Tea, cats and a new hunger

 

I've never been especially fond of cats, yet here I am spending my 32nd birthday surrounded by them.

What's more, I've just handed over the equivalent of S$16 for the privilege. Still, this is Tokyo, an ancient city known for its willingness to embrace the new.

Why not follow its example, I think, as I slide into a pair of slippers and tiptoe gingerly over the threshold of Cat Cafe Calico, trying my best not to step on the Persians and Russian Blues reclining on the carpet.

In case you're wondering, a cat cafe is a place where feline-lovers who lack the time or space to keep a pet can go to sip tea and play with immaculately groomed pedigree breeds.

The softly lit room is filled with couples and teenagers, who sit idly stroking the pampered pets nestling at their feet. Others are content simply to gaze into space as the strains of The Blue Danube Waltz from 2001: A Space Odyssey drift across the room.

It's a wonderfully calming place. Yet I was not drawn here simply by the desire to relax, or even to ruffle the fur of an outrageously expensive cat.

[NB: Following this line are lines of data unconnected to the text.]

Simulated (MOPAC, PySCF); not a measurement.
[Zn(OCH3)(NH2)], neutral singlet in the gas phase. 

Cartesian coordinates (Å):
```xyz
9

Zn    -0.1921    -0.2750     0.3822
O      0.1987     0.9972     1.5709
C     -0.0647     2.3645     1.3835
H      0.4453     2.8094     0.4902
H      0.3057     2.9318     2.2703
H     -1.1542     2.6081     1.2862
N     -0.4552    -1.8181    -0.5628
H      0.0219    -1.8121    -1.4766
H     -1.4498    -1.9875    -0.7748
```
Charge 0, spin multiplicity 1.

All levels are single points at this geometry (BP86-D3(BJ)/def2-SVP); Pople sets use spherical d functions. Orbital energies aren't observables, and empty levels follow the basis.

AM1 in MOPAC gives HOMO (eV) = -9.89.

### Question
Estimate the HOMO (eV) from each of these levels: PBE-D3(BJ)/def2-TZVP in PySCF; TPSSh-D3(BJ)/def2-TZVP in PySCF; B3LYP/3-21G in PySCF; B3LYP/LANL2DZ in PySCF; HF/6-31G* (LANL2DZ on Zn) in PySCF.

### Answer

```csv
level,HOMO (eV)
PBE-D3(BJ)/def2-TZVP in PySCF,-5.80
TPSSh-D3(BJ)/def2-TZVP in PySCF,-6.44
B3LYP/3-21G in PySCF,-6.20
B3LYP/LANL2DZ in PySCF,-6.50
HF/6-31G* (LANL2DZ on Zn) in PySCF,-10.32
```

What I really wanted was to satisfy a hunger that has been gnawing away at me ever since I turned 30. A hunger for new experiences.

Maybe it's a growing awareness of my own mortality. Even though I'm hardly at death's door, I no longer feel quite as invincible as I did when I was 25. I've started to find grey hairs, and the other day I caught myself complaining that a song sounded 'like a load of noise'.

Whatever the reason, I have a burning desire to see as much of the world as I can while I've still got the chance; before having children or looking after elderly parents make it harder to do.

Which is why moving to Singapore from Britain has definitely helped. It's the first time I've lived in Asia, so many of the little things that people here take for granted still seem delightfully fresh to me.

Whether it's watching construction workers snooze in the afternoon heat, or being hurled around the back seat of a taxi by a driver who thinks he's Michael Schumacher, each day brings something new.

Lion dances must be pretty old hat for most Singaporeans. But for me, the sight of the colourful, writhing creature coughing up oranges as the drums pound away is something I won't forget in a hurry.

Even tossing yusheng at reunion dinners remains a novelty, although after two Chinese New Years here, it's starting to wear off.

As I whip the strands of raw fish salad into the air with my clumsily held chopsticks, my wish often revolves around one thing - travel.

So far, my wife and I have made it to Beijing, Kuala Lumpur, Bali and Bangkok, but Tokyo was by far the most interesting.

As our hour-long session at the cat cafe draws to a close, we swop its soothing embrace for the ordered chaos of the city's neon streets. Goths, 'Lolitas' and followers of even more outlandish subcultures pack the pavements of Shinjuku, Tokyo's self-styled 'city of the future'.

Nobody pushes or shoves. The teeming crowd moves organically, like a shoal of fish that somehow always know how to avoid colliding with one another.

We dart into a side street and see crates of seafood packed in ice, looking so fresh you can almost feel the gills flap. Scattered among them are wooden tables where customers sip beer. Time for another new experience.

The waiter brings a whole fish, barely cooked, and we attack it with chopsticks, innards and all. I've no idea what kind it is, but it tastes like spray from the sea on a sunny day, and again I'm transported from the world of flashing arcades and manga cartoons to a calmer place far, far away.

Later, we stroll through Yoyogi Park, where cosplayers dressed like 17th-century wenches from the court of Louis XIV rub shoulders with kimono-clad ladies underneath the ginkgo trees.

Then it's back to the present, and an elevator ride to the 45th floor of Tokyo City Hall, where we gaze at the metropolis laid before us like a giant circuit board. Our elderly volunteer guide, Mr Yutaka Tsuchida, points in the direction of the Fukushima plant, which went into meltdown after last March's devastating earthquake, and I can't help thinking how fragile and temporary the urban landscape really is.

Yet underneath the sparkling modernity, there's something timeless about this 500-year-old capital that seems never to grow old. I only wish I could follow in its footsteps.

The writer, from England, is a Straits Times copyeditor. He has lived in Singapore for 17 months.